By Pat Sirois, SFI Director
The Fisheries Improvement Network (FIN) held its second annual meeting at the MFPC office on April 3. The meeting was attended by representatives of the U.S. Fish and Wildlife Service, Maine Department of Inland Fisheries and Wildlife, Maine Department of Marine Resources, Natural Resource Conservation Service, Keeping Maine’s Forests, The Nature Conservancy, Atlantic Salmon Federation, Maine Forest Service, and representatives of nearly 6 million acres of SFI certified forestlands.
“MSFI has worked hard to bring together forestry and fisheries interests to improve communication on the importance of fish-friendly crossings, to share information on stream habitats and priorities, and to exchange information on how best to improve passage issues,” said Jed Wright of USFWS. “Meetings, field visits and workshops are helping develop a collaborative environment where people are growing more comfortable sharing information and highlighting fish passage improvement projects that are happening across the landscape. Fish friendly crossings are the right thing to do for both infrastructure and ecological reasons – forums like FIN are helping us move forward with picking up the pace of restoring streams in Maine. Many landowners have participated in programs to inventory and assess their road crossings for fish passage barriers. There is great interest in knowing where the problems are, how to fix them, and to get them fixed.”
The event focused largely on stream connectivity and three specific areas.
- How can I identify fish passage issues on my land base?
- Where are the fish and where should I begin improving passage?
- How can I begin fixing barriers?
“I think the last FIN meeting was quite successful. It seemed obvious to me that there has been a considerable amount of trust built over the last couple of years between the fisheries agencies and the landowners,” said Keith Kanoti, water resource forester for the Maine Forest Service. “The regular forum for sharing of information that FIN provides is critical to maintaining this trust and networking to improve the fisheries resource in a way that makes sense.”
Presenters from the agencies offered ideas ranging from training programs for identifying fish passage barriers, to online tools identifying priority habitat areas where upgrading crossing efforts could be focused.
Landowners provided updates on progress made in upgrading crossings and shared several innovations developed and utilized in the last year for effective “Stream Smart” crossings that offered flexibility as well as lower unit costs. One such technique, piloted on Plum Creek land, using a concrete arch to cross a stream. The arch came from a form designed and produced by Dirigo Timberlands, a logging firm in North Anson. Dirigo Timberlands intends to produce these arches for distribution. For more information on the concrete arches call 207-807-6131.

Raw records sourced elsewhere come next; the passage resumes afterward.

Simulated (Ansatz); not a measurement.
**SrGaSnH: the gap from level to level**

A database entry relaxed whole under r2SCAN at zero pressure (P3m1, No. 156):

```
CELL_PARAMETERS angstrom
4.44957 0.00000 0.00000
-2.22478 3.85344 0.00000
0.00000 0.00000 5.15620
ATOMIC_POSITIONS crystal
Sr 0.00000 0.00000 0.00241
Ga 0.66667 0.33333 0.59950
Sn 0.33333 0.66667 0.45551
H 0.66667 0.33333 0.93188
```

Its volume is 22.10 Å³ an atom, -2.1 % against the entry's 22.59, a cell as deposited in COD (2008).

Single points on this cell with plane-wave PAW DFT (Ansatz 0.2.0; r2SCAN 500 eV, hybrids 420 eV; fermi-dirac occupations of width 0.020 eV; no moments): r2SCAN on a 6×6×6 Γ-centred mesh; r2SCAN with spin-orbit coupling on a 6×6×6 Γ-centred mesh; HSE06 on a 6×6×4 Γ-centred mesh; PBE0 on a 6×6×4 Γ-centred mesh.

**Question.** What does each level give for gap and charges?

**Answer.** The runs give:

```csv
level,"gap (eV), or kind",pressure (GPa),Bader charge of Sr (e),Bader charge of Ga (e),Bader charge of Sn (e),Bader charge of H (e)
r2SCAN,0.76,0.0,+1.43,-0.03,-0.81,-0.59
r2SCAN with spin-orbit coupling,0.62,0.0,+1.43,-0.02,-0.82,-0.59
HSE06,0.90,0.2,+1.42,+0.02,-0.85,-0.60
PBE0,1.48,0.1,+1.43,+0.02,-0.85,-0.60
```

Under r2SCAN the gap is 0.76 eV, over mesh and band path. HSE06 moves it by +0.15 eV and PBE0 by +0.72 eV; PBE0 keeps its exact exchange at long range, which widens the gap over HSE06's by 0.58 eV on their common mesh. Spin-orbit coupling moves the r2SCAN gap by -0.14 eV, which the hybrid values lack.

The FIN forum is the latest development in a growing relationship between SFI Landowners, state and federal agencies and NGOs to improve Maine’s fisheries through stream crossing upgrades on forest management roads to Stream Smart standards.
Sarah Medina with Seven Islands characterized FIN as “highly relevant with a good transfer of technical information between landowners and fisheries agencies. It is a good environment.”
Another idea from the last weeks FIN meeting was to widely distribute new Stream Smart ideas, tools and practices to the broader forest community and even public road’s interest. Beginning later this spring, FIN will begin distributing this information through “FIN FACTS” a new periodic online publication.